By Leroy Douresseaux
Jul 15, 2009 - 12:29
|Children of the Sea Volume 1 cover image is courtesy of barnesandnoble.com.|
Rated “T+” for “Older Teen”
When Ruka Akumi was younger, she saw a ghost at the aquarium where her father, Masa-Aki Azumi, works. Now, older, Ruka is a tomboy with a quick temper. She feels at home at Enokura Aquarium; at least, it’s better than home. She befriends Umi and his older brother, Sora, two mysterious boys who were raised by dugongs (a member of the manatee family) during the early years of their lives. The brothers also hear the same strange calls from the sea that Ruka hears.
In Children of the Sea, Vol. 1, the adults seem only vaguely aware of what the children are experiencing, although Umi’s guardian, Jim Cusack, seems to know more than the other adults. However, both the adults at Enokura and the children get caught up in a mystery involving the worldwide disappearance of the ocean’s fish. There also seems to be a mass migration of fish towards Japan. Why are they coming, and does it have something to do with Sora, whom Umi believes is dying?

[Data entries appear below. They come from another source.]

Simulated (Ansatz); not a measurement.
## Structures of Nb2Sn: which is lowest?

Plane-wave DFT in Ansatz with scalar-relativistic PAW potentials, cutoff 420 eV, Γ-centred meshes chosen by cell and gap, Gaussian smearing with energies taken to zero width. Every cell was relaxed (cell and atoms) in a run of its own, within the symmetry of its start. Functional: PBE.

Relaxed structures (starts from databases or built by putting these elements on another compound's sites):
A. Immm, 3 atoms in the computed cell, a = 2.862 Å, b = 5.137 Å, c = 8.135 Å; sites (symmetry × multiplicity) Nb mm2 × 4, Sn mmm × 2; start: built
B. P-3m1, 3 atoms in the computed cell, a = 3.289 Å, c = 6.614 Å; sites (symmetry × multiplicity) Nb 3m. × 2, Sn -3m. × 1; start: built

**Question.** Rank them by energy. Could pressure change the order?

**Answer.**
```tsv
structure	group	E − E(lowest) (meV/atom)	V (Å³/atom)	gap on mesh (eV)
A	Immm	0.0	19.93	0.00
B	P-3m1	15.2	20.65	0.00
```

THE LOWDOWN: Classifying the manga Children of the Sea into a particular genre is not nearly as rewarding as just reading the thing, and it certainly is a lovely read. It’s an ecological mystery story that’s also part family drama, fantasy, and suspense thriller. In a way, it reminds me of the 1980s ecological sci-fi comic book, The Puma Blues.
Children of the Sea’s narrative shares the youthful exuberance of the young characters at the heart of the story. The children’s inquisitiveness, their craving for the sea, and their openness to new experiences are the things that make the reader want to follow them and want to unravel the fantastic secrets Children of the Sea conceals. While Ruka, Umi, and Sora are nice characters, the star of this series, thus far, is the magical setting – the world of mystery and wonder in and around the ocean. Creator Daisuke Igarashi’s earthy art, with its busy line work and crosshatching and unsophisticated figure drawing, grounds this series in reality, which makes the moments of enchantment all the more breathtaking.
THE LOWDOWN: Readers who enjoyed Inio Asano’s Solanin may enjoy Children of the Sea.